Again, being gay doesn't eliminate the chance for parenthood or the progression of the family name, nor does being straight ensure the same.

I know you said you wouldn't be disappointed in the son, I'm just pointing out the other side of the argument.

TwAnKiEs
03-23-2009, 01:42 PM
I would blame the Miami Heat







seriously my goal is to see my children live a happy life, no matter what the situation is.

Kriz-Maxima
03-23-2009, 01:47 PM
I agree with the general sentiment, It wouldn't make a difference to me.

Drachen
03-23-2009, 04:25 PM
Again, being gay doesn't eliminate the chance for parenthood or the progression of the family name, nor does being straight ensure the same.

I know you said you wouldn't be disappointed in the son, I'm just pointing out the other side of the argument.

This is why I used the "likely" qualifier. I realize there are surrogate mothers, and having a child before admitting to being gay, etc. But the likelihood of a gay son having a child greatly dwarfs the likelihood of a straight son having a child. Though neither is 100% one way or another.

Strike
03-23-2009, 04:33 PM
I don't have kids. But if I did, I'd probably be apprehensive about it at first, then I wouldn't care as long as he/she is happy with themselves. As far as the carrying on the family name shit, I couldn't care less. I was adopted. If my kid and mate chose to adopt and raise a family, I'd be happy that they'd choose to give an "unwanted" child a happy home.
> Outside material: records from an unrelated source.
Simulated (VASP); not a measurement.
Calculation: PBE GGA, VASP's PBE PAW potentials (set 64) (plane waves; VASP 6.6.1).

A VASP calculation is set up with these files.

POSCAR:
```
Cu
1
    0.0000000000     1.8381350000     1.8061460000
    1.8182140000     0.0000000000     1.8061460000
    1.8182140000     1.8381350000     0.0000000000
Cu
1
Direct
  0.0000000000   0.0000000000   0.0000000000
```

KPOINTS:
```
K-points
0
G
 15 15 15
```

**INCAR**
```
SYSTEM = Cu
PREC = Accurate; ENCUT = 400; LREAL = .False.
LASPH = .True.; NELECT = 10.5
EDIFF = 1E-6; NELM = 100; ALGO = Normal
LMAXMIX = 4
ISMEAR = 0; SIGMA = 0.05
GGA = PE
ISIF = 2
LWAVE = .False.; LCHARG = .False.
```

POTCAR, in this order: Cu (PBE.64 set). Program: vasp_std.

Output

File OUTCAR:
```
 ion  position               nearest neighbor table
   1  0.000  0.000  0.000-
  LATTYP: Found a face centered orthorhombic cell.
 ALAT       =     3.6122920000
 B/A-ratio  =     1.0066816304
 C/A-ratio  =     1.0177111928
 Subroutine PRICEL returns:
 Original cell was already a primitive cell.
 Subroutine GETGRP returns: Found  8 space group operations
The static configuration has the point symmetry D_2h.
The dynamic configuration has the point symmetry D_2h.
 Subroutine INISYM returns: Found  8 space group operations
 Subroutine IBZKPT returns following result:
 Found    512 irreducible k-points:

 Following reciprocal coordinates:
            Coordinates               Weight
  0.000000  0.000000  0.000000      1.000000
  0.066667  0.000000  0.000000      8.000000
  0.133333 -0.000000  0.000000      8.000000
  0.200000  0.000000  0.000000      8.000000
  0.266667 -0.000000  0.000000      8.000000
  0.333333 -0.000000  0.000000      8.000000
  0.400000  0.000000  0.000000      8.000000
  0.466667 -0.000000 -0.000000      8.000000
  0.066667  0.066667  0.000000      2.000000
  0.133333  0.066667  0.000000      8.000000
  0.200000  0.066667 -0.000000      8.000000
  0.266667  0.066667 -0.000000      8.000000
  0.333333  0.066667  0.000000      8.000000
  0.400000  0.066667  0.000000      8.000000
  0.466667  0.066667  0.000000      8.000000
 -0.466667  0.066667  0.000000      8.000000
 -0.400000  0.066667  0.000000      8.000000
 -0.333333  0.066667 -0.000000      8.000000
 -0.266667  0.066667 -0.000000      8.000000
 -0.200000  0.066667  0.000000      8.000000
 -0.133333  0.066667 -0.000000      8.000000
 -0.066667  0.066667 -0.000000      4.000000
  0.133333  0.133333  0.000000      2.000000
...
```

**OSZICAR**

And as long as I still get to make the occasional gay joke, I'm cool with it.

David Bowie
03-23-2009, 05:33 PM
I really don't think that I'd care. I have been surrounded by gay people for a long time, and theyre mostly great.

If I had a son though, I would make sure that he did understand that there truely is a high risk of HIV in the gay male community, and that it's not just a homophobic steryotype.